Adam Lambert may wrapping up a U.S. tour fronting Queen, but his schedule will be busy for quite a while. A Queen + Adam Lambert tour of Australia and New Zealand kicks off Aug. 22; he's currently campaigning for AT&T's "Live Proud" project; and of course, there's his shrouded-in-secrecy third album, reportedly due for release in early 2015 (Adam won't confirm the date just yet).
In between whirlwind tourdates and recording sessions, Adam chatted with Yahoo Music about the challenges of filling Freddie Mercury's (fabulous) shoes, winning over Queen crowds, and how this summer's Queen experience may affect his solo music going forward. Don't stop him now, he's having too good a time…
YAHOO MUSIC: You've been on the road in the U.S. with Queen for more than a month now. How's it going?
ADAM: It's going really well. We've had a lot of warmth; you really feel the crowd come closer and closer as the show progresses. I mean, the first couple of songs, I can kind of look out and feel a little bit of "OK, all right, we're checking you out, we don't know yet…" And then there are certain moments in the show where I can feel the audience give in to all of it — which is part of what this is all supposed to be, like this suspension of disbelief. It's a little bit of an escape and a journey. Parts of it are supposed to be ridiculous; that's the spirit of the band, that's what they always were, so that's one of the reasons why I wasn't shy with the fashion or some of my choices energetically onstage. That's the spirit of this band, that's how it was originally intended to be presented, and I want to try my damnedest to bring that spirit to life again!
You definitely weren't shy with the fashion. At one point in the show, you even wear a glittering crown…
Ha, everybody is all about this crown! I mean, yeah, I'm sure there's a lot of symbolism in it. I just kind of thought, "The band is Queen, I should get a crown!" Freddie came onstage famously with a cloak, like a cape and crown, at one point, and I just thought that was so camp and ridiculous and hilarious, so I wanted to do it too… although my crown is a little sparklier.
Some Queen purists on message boards gave you a hard time about that crown… like you were trying to be Freddie or something…
Well, what I think is really cool about the show is that we've purposely, visually and musically, tried to not stray too far from the O.G. Queen, even though it's a new incarnation. I think we all kind of agreed, "Let's recreate some of these moments and iconic sounds and looks and styles" — even with the fashion, I looked at a lot of Freddie's old costumes and where he was getting his inspiration from and what time period, and kind of tried to go there a little bit.
Was it daunting taking on Freddie's solo song "Love Kills" in concert, since he never performed it himself during his lifetime?
Yeah, in a way, but that was also the exciting thing about it — that it's harder to compare that one, as opposed to me singing "Who Wants to Live Forever," where you can listen to the original of that and go, "Well, Freddie's amazing…"
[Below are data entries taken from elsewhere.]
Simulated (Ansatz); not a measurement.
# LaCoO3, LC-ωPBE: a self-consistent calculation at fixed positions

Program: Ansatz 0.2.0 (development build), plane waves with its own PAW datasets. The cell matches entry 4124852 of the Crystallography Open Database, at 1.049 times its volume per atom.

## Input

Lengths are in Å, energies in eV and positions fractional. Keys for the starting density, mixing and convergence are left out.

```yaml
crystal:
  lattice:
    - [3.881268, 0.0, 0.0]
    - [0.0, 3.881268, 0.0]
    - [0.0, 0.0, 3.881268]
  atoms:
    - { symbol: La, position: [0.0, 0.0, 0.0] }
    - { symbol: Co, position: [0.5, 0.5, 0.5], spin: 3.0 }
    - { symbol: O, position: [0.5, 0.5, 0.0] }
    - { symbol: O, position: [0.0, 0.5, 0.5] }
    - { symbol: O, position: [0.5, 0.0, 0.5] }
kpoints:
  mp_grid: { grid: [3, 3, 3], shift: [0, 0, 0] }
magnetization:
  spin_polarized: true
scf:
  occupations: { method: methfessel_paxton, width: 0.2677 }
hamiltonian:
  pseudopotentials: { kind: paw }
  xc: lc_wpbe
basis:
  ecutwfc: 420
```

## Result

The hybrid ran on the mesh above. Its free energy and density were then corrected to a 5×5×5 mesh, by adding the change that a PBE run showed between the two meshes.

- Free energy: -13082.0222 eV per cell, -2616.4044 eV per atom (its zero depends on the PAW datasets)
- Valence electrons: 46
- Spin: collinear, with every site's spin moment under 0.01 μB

What have you enjoyed most about singing the Queen classics?
I have a theater background and I've done outlandish, over-the-top stuff, so when we get to those songs in the set, it's an easy fit. But I also really like doing the funkier, bluesier stuff. I also like that at the end of "Somebody to Love," I can kind of go to church a little bit with it. These are the kind of moments that I always love when I'm onstage, and I get to play dress-up!
Do you think that beyond touring, you and Queen would ever make an album of all-new material? That would be interesting.
I don't know. You can never say never at this point. I mean, if I had someone tell me five years ago, "Oh, you're going to be on a summer arena tour with Queen," I would have said, "Really?" So I'm sure if it's the right thing and we all feel like it's the right time, the right song or whatever, it could happen. It's not really in the mix yet, right now. We definitely are just trying to focus on what's ahead of us in the next month. And, on the horizon, I've been working on my album…
How do you think your Queen experience will affect that album? How has it influenced you?
I think one of the cool things about being on tour with this group is that it opens up a lot of different doors musically. I mean, Queen do Southern bluesy rock, they do pop, they do glam/theatrical/operatic s---, they do punk. Their music goes all over the place and obviously spans decades, and so it kind of makes me feel, for my upcoming album, really liberated to do whatever the f--- I want, song to song. I think that nowadays, trying to box oneself into a genre is kind of outdated; it doesn't feel like that's what's happening. I think everybody is going, "OK, I'm going to borrow from this, that, and the other thing; these are my references, and I'll mix it all together in some new way." I think there's going to be some new sounds on this album that I haven't really gone into before, and some stuff that's very signature me, and some stuff that's a little retro, but not too retro…
You definitely drew a lot from the '70s and '80s on your first two albums.
Totally, there's some things from every decade that you could point out. I love a lot of '70s stuff; I love a lot of stuff from the '90s. It's funny how trends change, you know? Now all of a sudden, all this '90s-sounding house music is becoming pop now, and it's like, who would have saw that coming?
I kind of think your album Trespassing was ahead of its time by a year or so. It had Nile Rodgers and Pharrell Williams on it, then a year later Daft Punk's "Get Lucky" blew up, and now Nile and Pharrell are everywhere…
You know, it's funny. I think what's funny about the music business, that I've learned kind of the hard way, is that part of it is the music — you have to have good songs, obviously, or else your product isn't there — but so much of it is about timing and positioning. The business of music is really tricky, and everything has to kind of work in unison, in harmony, to make for a successful release. And that's just something I'm still learning about. I think with this one coming up, without being able to give away all the details of the business plan, it's a much different situation: different label, different producers, different people involved, different management. It's all going to be a different ballgame, so I'm really excited.